Thank you for your insightful answers!
I have thought about some of the points, and I’ll try to address those I have some contentions with clearly and respectfully. If anyone is in the mood to argue about the topic, I’m totally up for it.
I might be a bit argumentative, but in the end, I’m doing this because I’m really curious about this issue, and would like to have a clearer picture on this topic. Please correct me whenever you feel like my comments are incorrect.

During my university years in statistics, the most important thing I have learned is that more data does not always mean better data. In theory, I can imagine, that actually continuously surveying the user’s behavior might give the developers valuable information, but the thing is that the more types of data you collect in parallel, the more likely that there will be random correlations.

When doing statistical inferences, like this is something that looks good when we first think about it, but I wonder if the people who try to use the mass data collection for telemetry with this purpose, have the proper understanding of statistics to be able to separate real data from noise, and to find real causal connections. For instance, doing A-B testing is kind of the minimum to make the statistics meaningful.
I don’t know if FOSS developers put in the effort to plan out these tests to make sure their conclusions are correct, or do they just look at the big bunch of data they get and try to make sense of it?
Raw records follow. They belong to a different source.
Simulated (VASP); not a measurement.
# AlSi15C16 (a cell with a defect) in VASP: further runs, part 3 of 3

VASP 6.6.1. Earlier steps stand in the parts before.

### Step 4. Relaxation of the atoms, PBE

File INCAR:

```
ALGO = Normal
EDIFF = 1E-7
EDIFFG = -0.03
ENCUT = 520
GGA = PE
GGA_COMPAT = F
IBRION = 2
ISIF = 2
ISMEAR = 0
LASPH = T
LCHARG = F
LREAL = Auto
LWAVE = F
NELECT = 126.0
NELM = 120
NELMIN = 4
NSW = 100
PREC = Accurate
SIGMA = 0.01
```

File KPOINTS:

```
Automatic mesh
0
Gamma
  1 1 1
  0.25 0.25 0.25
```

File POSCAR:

This seems like a valid point, but I guess this is something you only have to do once per installation, as an automated survey of the hardware. I get the point of things like this, I’m more worried / concerned about the effectiveness of data collection that is continuous throughout the use of the software.

I remember hearing about this story, very interesting point, especially how it did end up giving insight on something that the wasn’t really planned for. I personally wouldn’t want my OS to send automatic crash information to the distro maintainer, but I do see the value in easy, direct crash reporting.

I get it’s a joke, but it’s really misses the mark for the discussion I would like to have. I wholeheartedly agree that feedback is super important, there is no denying in that. And not every method of gathering feedback is telemetry. And not every method of gathering feedback is giving you the proper feedback you actually need. Staying with your analogy, if you want your jokes to get better, you don’t try to get feedback from your employees, whose paycheck depend on you, for example.

Thank you for reading my replies this far. Based on the current discussion, there is one thing I’m still looking for an answer for:
Can anyone give me a good example or a counterexample of continuous and repeated surveillance of the behavior of a massive chunk of the users resulted in valuable information for developing a software?
Did it work better than having a few select people try the software out in a controlled environment, with maybe a pre- and a post-trial interview?

popey · May 23, 2021, 2:43pm

I think you’re missing the point. Reliability can also mean having consistent and accurate data. Not necessarily about getting a large volume of data, but a representative set. For example the desktop installer on Ubuntu has an option to opt out of sending the install data. In that case a ping is still sent (contentiously) with no data. This allows the team gathering the metrics to gauge how many of the people who were presented with the option decided to send, and how many didn’t. Having a gauge on what proportion of the userbase sent that data, and what section didn’t, allows you to be more confident that the data you got was reliable.

Some of us had people with data science backgrounds work on the data. Not every project looks at a pile of data and makes uneducated guesses.

Absence of evidence isn’t evidence of absence. Just because you don’t have the examples, doesn’t mean your assertion that it’s bad is correct.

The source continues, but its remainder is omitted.